In Memory of Kevin Wong Hoy, CAFHOV Founder.

Kevin was a social worker working at International Social Services in Richmond in 1993 when a seminal international conference, “Histories of the Chinese in Australasia and the South Pacific”, was held at the Chinese Museum in Melbourne. By 1999 Kevin had published his first book, “Collected Papers on the Yet Foy Family of Queensland”. His exploration of his family’s contribution to the history of north Queensland had led him down a new road. He went on to enrol as a postgraduate student in the Department of Asian Studies at Latrobe University.

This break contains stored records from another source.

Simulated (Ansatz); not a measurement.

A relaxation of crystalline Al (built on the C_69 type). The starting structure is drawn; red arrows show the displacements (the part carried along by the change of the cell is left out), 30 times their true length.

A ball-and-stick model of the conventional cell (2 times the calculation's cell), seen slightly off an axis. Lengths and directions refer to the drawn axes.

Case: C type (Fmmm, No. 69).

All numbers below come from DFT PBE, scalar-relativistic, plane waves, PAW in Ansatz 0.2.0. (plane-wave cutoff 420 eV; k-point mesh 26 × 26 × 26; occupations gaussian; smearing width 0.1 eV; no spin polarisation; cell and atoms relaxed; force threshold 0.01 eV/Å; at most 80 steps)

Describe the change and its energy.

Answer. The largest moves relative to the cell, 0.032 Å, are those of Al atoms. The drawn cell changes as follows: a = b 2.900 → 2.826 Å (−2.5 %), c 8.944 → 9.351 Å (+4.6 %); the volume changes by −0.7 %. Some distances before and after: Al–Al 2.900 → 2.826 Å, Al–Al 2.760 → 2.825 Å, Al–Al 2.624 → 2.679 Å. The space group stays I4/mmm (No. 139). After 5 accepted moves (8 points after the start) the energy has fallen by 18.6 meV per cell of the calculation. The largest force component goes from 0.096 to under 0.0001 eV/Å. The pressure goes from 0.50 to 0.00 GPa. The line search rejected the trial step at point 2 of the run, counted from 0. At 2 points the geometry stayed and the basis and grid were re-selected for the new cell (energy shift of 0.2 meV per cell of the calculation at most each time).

Kevin presented his research at a second significant event, the “Chinese Heritage of Australian Federation Conference” at the Chinese Museum in 2000. He made connections with conference attendees of similar family backgrounds. Ongoing community research activities were encouraged by conference organisers. Subsequently Kevin Wong Hoy, the late Nancy Kwong, her sister Edna Cooper, the author and others formed the Victorian Chapter of the Family History Group in association with the Chinese Historical Society of Australia in NSW. In December of the following year CAFHOV was formed by the same small group. Kevin’s passion for Chinese Australian history and his ability to articulate, to energise and to organise gave CAFHOV a strong foundation.

By 2002 Kevin was well into his research. He was interviewed by ABC radio and spoke about his family’s roles in the communities of north Queensland. He also published “Yip Hoy and his family: A Monograph”. The following year he gave a presentation on the Chinese of north Queensland at the 10th Australasian Congress on Genealogy and Heraldry in Melbourne.

Studying Chinese Australian history at Latrobe University was broadening Kevin’s interests beyond the familial. He gave a talk for the Hotham History Project at the North Melbourne Library in 2003 on the Chinese miners in the Buckland Valley and in 2004 contributed to the Journal of Australian Colonial History with an article about Thursday Island and its Chinese community.

Kevin continued to lead CAFHOV throughout the decade. He encouraged the production of “Secrets, Silences and Sources”, the book CAFHOV published in 2005 and wrote the chapter “Chinese-Australian history vs. huaqiao history: Chinese in north Queensland” for it. He was also working hard to gain funding for geophysical exploration of the fate of the Chinese miners caught in the 1857 Buckland Riot.

In 2006 Kevin’s career in history took two more steps. His Masters thesis “Becoming British subjects 1879-1903: Chinese in north Queensland” was accepted by Latrobe University. In addition he co-authored an article on Chinese agitation on the Victorian goldfields for the book “Eureka: Reappraising the Australian legend”. Kevin also co-authored an article for the Journal of Chinese Australia on the Chinese temple dedications in the Buckland Valley.

By 2007 the Buckland Chinese Australian Heritage Project was completed. Kevin had been a key driving force. He and fellow members of CAFHOV attended the July 2007 ceremony where the monument dedicated to the memory of those who lost their lives in the 1857 riot was unveiled. In the same year Kevin contributed an essay on the Buckland riots to the book “Deeper Leads: New Approaches to Victorian Goldfields History”.

After leaving CAFHOV in 2009 Kevin continued to focus on his Queensland interests as the joint editor of  “Rediscovered Past: China in northern Australia” (2009). He also became the President of Chinese Heritage in Northern Australia Inc. and promoted the developing history of the area. In 2010 he published “Miscellaneous – a Further Collection of Stories by Descendants of the Yet Foy Family of Queensland” and received  a grant from the Northern Territory government to research the history of the Chinese cook Hung Bak Cheong, (celebrated by Aeneas Gunn in “We of the Never-Never”). His last book “Cheon of the Never-Never” was launched at the Chinese Museum in Melbourne in December 2012, with many friends and supporters present.

A month later, in spite of his illness, Kevin attended the gala unveiling of the Hap Wah commemorative plaque at the Chinese New Year Festival in Cairns. This was the culmination of a community history project Kevin facilitated. The nineteenth century Hap Wah sugar plantation was the first major agricultural venture in the Cairns area. Kevin’s father was born in Cairns in 1927.

This tribute to Kevin only touches on some of the contributions he made in the last decade of his life to the education of Australians about their country’s history. He was passionate about this task and persistent in his efforts to achieve it. Well done Kevin. You have made a difference. It was a privilege to have known you.